With your kart, the maylo shark you had:

  • zero kpi?
  • zero camber or some built into the spindle?
  • similar scrub radius but attained by decreasing the front track?
  • what was the difference in feel?
  • how was the front track in relation to rear, similar to other karts?

Zero camber, zero kingpin inclination, 14° caster. Inside tread width on the front was the same as the inside tread width on the rear. All these things were arrived at after careful consideration. Never measured the scrub radius. Wheelbase was 42 inches. Frame was 1 inch OD chrome Molly, condition N.

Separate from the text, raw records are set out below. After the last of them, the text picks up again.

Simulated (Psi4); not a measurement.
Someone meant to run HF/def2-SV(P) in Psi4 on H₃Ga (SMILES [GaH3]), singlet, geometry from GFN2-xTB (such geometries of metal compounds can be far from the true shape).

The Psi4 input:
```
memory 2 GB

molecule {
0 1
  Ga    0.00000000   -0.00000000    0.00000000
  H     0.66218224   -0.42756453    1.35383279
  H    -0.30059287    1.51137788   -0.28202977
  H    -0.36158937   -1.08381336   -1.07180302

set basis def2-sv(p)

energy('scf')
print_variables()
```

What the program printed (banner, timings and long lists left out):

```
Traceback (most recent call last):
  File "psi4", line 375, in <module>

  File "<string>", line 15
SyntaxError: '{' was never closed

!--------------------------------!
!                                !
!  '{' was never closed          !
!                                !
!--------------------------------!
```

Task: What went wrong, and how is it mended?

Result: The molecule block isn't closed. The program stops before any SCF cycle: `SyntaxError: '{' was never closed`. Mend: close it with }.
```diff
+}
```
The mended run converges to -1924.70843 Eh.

I have no doubt these things could have been improved on, but that kart was easy drive and had no handling problems.

Mayko kart, Mayko aluminum fuel tank, Mayko pipe, Mayko header, and engines built by yours truly (91, 101, open 91) we did pretty well.

Super interesting. Just looking at the kart, the scrub radius looks really small compared to modern day karts.

Just hypothesising on the difference in feel between a kart with 10+ degrees of KPI and a kart of your design, i’d think a modern day kart would feel relatively numb on turn in then increase in feel as one turns the steering wheel (following the arc of the wheels movement). But with the zero kpi kart it should be a straight line, no arc, and probably feels more precise. As a result of the straight line, you can run less caster, which in turn effects dynamic camber, allowing more of the front tire to be contact with the road with the steering turned.

Am I talking sense?

Can’t really say if there is any difference in feel, I didn’t notice any.

I don’t know much about scrub radius, other than what I read in Wikipedia. Even then, comparing a car to a kart is of no use as far as I can see. Cars have very little caster, they depend more on kingpin inclination to keep the tires rolling straight. They don’t need to lift the inside rear tire, unlike a kart, with its live axle.

Karts today need very wide front and rear tracks. The reason for this, I believe, is to lower the center of gravity. What surprises me is; they keep making the axle and spindles longer rather than making the kart frames wider. Although I’m not saying this is wrong, I do wonder way there are no wider frames!